Goldman Sachs Group Inc. is marketing bonds in Australia, the first such offering by a U.S. bank in 2 1/2 months.
The Wall Street lender that generates most of its revenue from trading is offering five-year Australian dollar-denominated notes at a yield of about 170 basis points more than swaps, spokeswoman Hayley Morris said. Goldman Sachs last sold similar debt in November, when it priced A$600 million ($557 million) of bonds with the same tenor at a 195 basis-point spread, data compiled by Bloomberg show.
Bank of America Corp. was the most recent U.S. lender to issue bonds in Australia, selling A$850 million of 2018 notes on May 14, according to data compiled by Bloomberg. Following record debt sales in May, issuance in the South Pacific nation dropped to the least since December 2011 last month as concern the Federal Reserve will reduce stimulus roiled global markets.
The average spread for financial-company bonds in Australia spiked to as high as 130 basis points more than swaps on July 2 before narrowing to 115 on July 26, Bank of America Merrill Lynch index data show. While the premium is nearing its level before Fed Chairman Ben S. Bernanke spoke about tapering at his June 19 news conference, issuance has remained muted and July is the second-slowest month this year.

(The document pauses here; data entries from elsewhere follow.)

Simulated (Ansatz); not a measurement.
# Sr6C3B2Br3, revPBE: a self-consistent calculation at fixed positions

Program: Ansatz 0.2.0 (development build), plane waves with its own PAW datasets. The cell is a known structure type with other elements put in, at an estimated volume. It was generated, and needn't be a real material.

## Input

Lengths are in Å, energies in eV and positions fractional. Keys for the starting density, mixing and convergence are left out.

Goldman Sachs holds the seventh-highest credit rating at Moody’s Investors Service and Standard & Poor’s. Bank of America carries the same A- ranking as Goldman Sachs at S&P and is graded two levels lower at Moody’s. The 5-1/4 year paper it sold in May was priced at a spread of 190 basis points.
The current Goldman Sachs transaction is being managed by the lender itself, Australia & New Zealand Banking Group Ltd., National Australia Bank Ltd. and Royal Bank of Canada, according to a person familiar with the matter, who asked not to be identified because the terms aren’t set. The notes are expected to price tomorrow, the person said.